Neutralinos aren’t the only kind of dark matter that scientists have suggested could form stars. Some researchers think there could still be dark matter stars out there made from bosons. Boson particles carry the fundamental forces, including the strong, weak, and electromagnetic force. For example, photons are bosons that carry the electromagnetic force.
But some scientists think that dark matter could have its own boson. These dark bosons could be dark matter itself, or they could simply cause its interactions with regular matter. Dark matter bosons also might be able to coalesce into dark matter stars, though they’d behave rather strangely.
Ordinary stars like our Sun are made of fermions, such as protons, electrons, and neutrons. But boson stars would be made of bosons, which follow different rules than we're used to in our day-to-day experiences.
For example, the fermions in normal stars behave like people. Two people can’t occupy the same physical space at the same time, and they have to take turns standing in a given spot. But bosons act more like waves in water. And when waves come together, they don't push each other out of the way. Instead, they add together and make a bigger wave. In physics, this is called a Bose-Einstein condensate. A dark boson star would be like a giant, dense Bose-Einstein condensate in outer space. And it might resemble another extremely compact object — a black hole.
In fact, a recent study published in the journal Physical Review Letters suggested that scientists may have already witnessed two boson stars collide. In May 2019, the Laser Interferometer Gravitational-Wave Observatory caught the ripples in space-time caused by the collision of two weirdly large black holes. The pair were some 66 and 85 times the mass of our Sun, respectively, which is larger than current theories suggest should be possible through the death of massive stars.

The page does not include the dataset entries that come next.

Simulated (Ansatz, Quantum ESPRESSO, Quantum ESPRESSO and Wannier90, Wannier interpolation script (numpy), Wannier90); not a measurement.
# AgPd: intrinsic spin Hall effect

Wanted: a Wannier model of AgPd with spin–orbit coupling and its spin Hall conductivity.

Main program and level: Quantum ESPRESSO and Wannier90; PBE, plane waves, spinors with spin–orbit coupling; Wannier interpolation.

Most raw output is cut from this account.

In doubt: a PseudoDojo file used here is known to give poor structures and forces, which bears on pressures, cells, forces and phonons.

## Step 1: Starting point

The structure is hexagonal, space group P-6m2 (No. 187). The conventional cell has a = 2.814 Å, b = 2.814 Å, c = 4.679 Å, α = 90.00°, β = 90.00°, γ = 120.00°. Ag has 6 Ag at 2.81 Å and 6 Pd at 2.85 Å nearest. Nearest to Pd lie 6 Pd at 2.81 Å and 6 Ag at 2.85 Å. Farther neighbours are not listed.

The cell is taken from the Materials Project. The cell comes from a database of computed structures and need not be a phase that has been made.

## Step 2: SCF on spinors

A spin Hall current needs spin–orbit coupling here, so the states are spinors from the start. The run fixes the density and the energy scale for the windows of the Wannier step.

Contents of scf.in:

It’s possible that each of these black holes were the products of previous, smaller black hole mergers. But after the team ran that option through their models, they realized that such an outcome would be indistinguishable from the collision of two dark boson stars.
If it turns out the universe is replete with these hypothetical dark boson stars, it would finally explain the enduring mystery of why scientists haven't been able to track down dark matter.